Like many habitually shy babooners I am cowed by crowds. In a gathering of two or more people I will tend to move to the periphery, which is no easy task if there is only one other person in the room. My party personality falls far short of “gregarious” and doesn’t quite make it to “lively”, landing much closer to “quiet” and “thoughtful” and sometimes, “a houseplant”. Were I inexplicably attending a massive public event on the National Mall like today’s “Rally to Restore Sanity”, led by comedians Jon Stewart and Stephen Colbert, I think I would be most comfortable experiencing it from somewhere around Alexandria, Virginia.
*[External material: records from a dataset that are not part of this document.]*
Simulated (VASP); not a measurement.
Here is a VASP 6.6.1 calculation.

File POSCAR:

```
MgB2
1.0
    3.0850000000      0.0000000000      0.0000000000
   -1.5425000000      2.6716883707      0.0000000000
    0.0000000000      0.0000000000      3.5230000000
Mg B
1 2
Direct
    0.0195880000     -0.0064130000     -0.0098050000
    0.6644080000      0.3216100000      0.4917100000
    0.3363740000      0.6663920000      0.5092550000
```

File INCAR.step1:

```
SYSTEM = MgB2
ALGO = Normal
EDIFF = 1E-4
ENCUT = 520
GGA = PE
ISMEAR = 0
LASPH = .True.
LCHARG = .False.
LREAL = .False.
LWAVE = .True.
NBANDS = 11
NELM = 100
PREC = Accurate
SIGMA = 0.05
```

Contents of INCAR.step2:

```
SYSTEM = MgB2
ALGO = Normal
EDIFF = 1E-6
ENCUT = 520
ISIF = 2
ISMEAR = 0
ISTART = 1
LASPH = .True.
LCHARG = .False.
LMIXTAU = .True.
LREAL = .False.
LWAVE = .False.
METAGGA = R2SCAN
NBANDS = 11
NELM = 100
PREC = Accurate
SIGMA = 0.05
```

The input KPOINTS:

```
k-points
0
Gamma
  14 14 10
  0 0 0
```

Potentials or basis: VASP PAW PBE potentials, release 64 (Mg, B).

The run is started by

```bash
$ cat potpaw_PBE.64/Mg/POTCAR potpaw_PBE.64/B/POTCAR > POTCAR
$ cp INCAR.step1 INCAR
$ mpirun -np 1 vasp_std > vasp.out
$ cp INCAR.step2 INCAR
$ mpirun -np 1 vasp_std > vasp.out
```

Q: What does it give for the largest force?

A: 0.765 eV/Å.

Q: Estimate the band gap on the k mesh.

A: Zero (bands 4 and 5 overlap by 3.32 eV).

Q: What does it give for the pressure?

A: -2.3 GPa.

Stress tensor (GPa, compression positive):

Still, I hope Comedy Central’s stars and their fans have a beautiful and memorable day. Sanity is worth rallying around. Moderation and respect are good goals for the national conversation. Getting people whipped into a state of frenzy over reasonable discussion and principled compromise is an appropriately ironic mission for this mammoth gathering on the eve of the midterm elections.
I’m not surprised to see that a phony “debate” has sprung up over whether it is fitting for comedians to be so politically prominent, as if humor was somehow separate and distinct from other forms of human communication. Making a joke of it is how we deal with things. All things. Laughter is a way to gain perspective. And there’s nothing at all in the Constitution about any kind of “separation of mirth and state”. Take a look. The phrase doesn’t appear. I rest my case.
Stewart and Colbert are good, and I’m a fan. But when I think of great comedy duos, another pair comes to mind first. Over the past few days I’ve had the pleasure of enjoying a new 4 CD set of the collected works of the legendary radio comedy duo “Bob and Ray”. These guys were absolutely the best at drawing a laugh with an absurd situation, a line, a phrase, an inflection, or a sound. Were they political? Their portrayal of the imperious Commissioner Carstairs, tyrant of the zoning board of the city of Skunkhaven, was a dead ringer for the red baiting Senator Joseph McCarthy. But alongside their uncanny grasp of human nature and their casual ability to skewer the occasional politician, Bob and Ray excelled at exposing the inanities of media – a mission they share with Stewart and Colbert.
Here are Bob and Ray on the Tonight Show with Johnny Carson.
Who makes you laugh?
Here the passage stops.